The child who is neglected certainly suffers from not getting the love or attention they need. However, they often learn a “sink or swim” mentality. The ones who “sink” don’t do well, and will likely feel like victims, become depressed or develop other psychological problems. Some of them survive by trading on their victim position, and get others to do things for them. The ones who “swim” learn early that they have to make things happen for themselves, and can go on to become successful adults—they have been forced to learn coping skills.

Setting boundaries for your child helps them to learn the coping skills they need—the earlier the better, within reason. And, when you set boundaries for your child, you are making their world feel safe. They learn what is okay to experiment with and what isn’t. They are able to learn the consequences of their actions in an environment that is safe. You’re not going to let them walk off the edge of a cliff, but you will allow them to get close enough to the edge to enable them to enjoy the view. You are developing a level of trust with your child that is valuable to them.

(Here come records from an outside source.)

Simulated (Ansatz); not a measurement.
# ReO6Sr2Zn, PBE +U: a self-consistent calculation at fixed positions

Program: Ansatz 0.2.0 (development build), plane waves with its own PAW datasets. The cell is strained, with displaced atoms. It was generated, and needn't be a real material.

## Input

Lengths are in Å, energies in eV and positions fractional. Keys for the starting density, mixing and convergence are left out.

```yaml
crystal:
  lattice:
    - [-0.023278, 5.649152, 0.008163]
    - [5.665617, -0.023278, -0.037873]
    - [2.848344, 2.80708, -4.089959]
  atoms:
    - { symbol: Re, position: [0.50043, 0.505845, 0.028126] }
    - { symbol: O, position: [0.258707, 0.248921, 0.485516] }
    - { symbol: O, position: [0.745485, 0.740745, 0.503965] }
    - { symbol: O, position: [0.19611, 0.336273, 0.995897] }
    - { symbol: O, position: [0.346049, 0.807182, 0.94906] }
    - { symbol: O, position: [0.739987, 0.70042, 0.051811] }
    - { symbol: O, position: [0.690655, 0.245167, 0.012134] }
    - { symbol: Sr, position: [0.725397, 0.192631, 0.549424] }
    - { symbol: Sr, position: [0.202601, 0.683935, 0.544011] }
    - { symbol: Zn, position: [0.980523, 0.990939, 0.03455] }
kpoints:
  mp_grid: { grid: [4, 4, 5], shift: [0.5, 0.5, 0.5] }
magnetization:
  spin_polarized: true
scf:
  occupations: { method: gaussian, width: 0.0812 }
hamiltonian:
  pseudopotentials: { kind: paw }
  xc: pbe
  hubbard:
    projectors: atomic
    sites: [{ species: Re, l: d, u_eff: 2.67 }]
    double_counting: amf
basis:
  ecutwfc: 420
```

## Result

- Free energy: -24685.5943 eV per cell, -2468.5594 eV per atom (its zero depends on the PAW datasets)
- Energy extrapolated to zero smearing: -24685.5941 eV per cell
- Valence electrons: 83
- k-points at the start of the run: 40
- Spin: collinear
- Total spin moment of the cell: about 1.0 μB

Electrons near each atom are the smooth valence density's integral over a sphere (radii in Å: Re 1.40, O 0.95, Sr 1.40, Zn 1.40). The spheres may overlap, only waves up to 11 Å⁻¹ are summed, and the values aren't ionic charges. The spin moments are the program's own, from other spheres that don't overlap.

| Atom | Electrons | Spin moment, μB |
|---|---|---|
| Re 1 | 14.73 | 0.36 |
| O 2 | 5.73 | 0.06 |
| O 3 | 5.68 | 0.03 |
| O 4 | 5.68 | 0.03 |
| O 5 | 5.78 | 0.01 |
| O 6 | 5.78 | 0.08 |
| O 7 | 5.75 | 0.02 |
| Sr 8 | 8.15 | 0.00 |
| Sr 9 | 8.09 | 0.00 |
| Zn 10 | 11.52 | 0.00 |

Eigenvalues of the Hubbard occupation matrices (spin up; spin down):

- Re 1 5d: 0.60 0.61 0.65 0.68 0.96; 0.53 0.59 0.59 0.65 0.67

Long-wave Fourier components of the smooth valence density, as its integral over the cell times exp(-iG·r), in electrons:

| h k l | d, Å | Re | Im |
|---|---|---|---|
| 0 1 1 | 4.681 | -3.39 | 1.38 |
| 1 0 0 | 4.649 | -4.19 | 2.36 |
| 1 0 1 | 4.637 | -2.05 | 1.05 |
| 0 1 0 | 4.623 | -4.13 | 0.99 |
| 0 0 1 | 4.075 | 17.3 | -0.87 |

Not only does setting boundaries for your child help them, it helps you as a parent. It helps you clarify your perspective as well as theirs. It saves you considerable time and energy, avoiding having to deal the consequences of their unhealthy or unacceptable behaviors.  And, you will feel stronger and more sure of yourself, while you are gaining the trust and respect of your child.

Questions to Ask Yourself:
1. How and when do I set boundaries with my children?
2. What do I notice about their response?
3. What stops me or helps me to set boundaries with my children?
4. How and when do I set boundaries with others?
5. What makes it easier or more difficult for me to set boundaries?
6. What would I like to change about setting boundaries?